The cast came together because they shared my belief
and vision for the story and I was grateful and very privileged
for their support.
DK: Your film was presented at the Cannes film
market what was the reaction of the professionals to your film
and did you find a distributor ?
KM: We are in the middle of the market at this
moment with more screenings. So far, the reaction has been positive.
We have been very low key in finding the right partners to represent
us as sales agents and distributors because we want to make sure
the film is at it's best before presenting it to audiences. We
have held test screenings and focus groups and discovered that
the film has been more favorably received by women more than men
due to its delicate message. This helps us with our distribution
strategy so that we can get this film in front of audiences who
are underserved and are hungry for a film such as ours. Positioning
a film is as daunting a task as actually making one.
DK: Were you tempted to shoot your film in
Iran and do you hope to show this film in your homeland one day?

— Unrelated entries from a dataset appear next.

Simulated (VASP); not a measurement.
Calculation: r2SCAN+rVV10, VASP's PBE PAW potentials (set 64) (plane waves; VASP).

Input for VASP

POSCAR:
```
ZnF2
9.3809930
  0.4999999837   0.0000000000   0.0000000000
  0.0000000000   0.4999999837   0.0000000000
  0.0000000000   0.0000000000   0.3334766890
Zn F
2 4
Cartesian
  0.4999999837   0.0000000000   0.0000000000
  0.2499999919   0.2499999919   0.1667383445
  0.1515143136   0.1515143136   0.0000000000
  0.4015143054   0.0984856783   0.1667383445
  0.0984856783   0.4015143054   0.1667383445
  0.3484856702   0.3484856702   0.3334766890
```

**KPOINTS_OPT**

KM: I was discouraged to shoot this film in Iran
by very prominent people within the Iranian Film Community. Ironically,
those same people are now thrilled that I listened to their words
of advice because the film has been actually completed without
unnecessary governmental red tape and interference. I would love
to show this film in Iran someday. It would be a great privilege
DK: Vanessa Redgrave gives a small but
charismatic performance in your film what was it like to work
with her and did she like your script?
KM: Vanessa's performance elevates my film to another
level. Her gracious support and beautiful performance is the essence
of why this film was so special to me. As a first time director,
it was a dream come true to work with a living legend. The only
reason she accepted the role was that she believed in the message
of the story so strongly.
DK: What advice would you give to other aspiring
directors who would want to launch themselves in a cinematic
KM: Stay true to your beliefs, ask for help and
LISTEN to the people who care about you.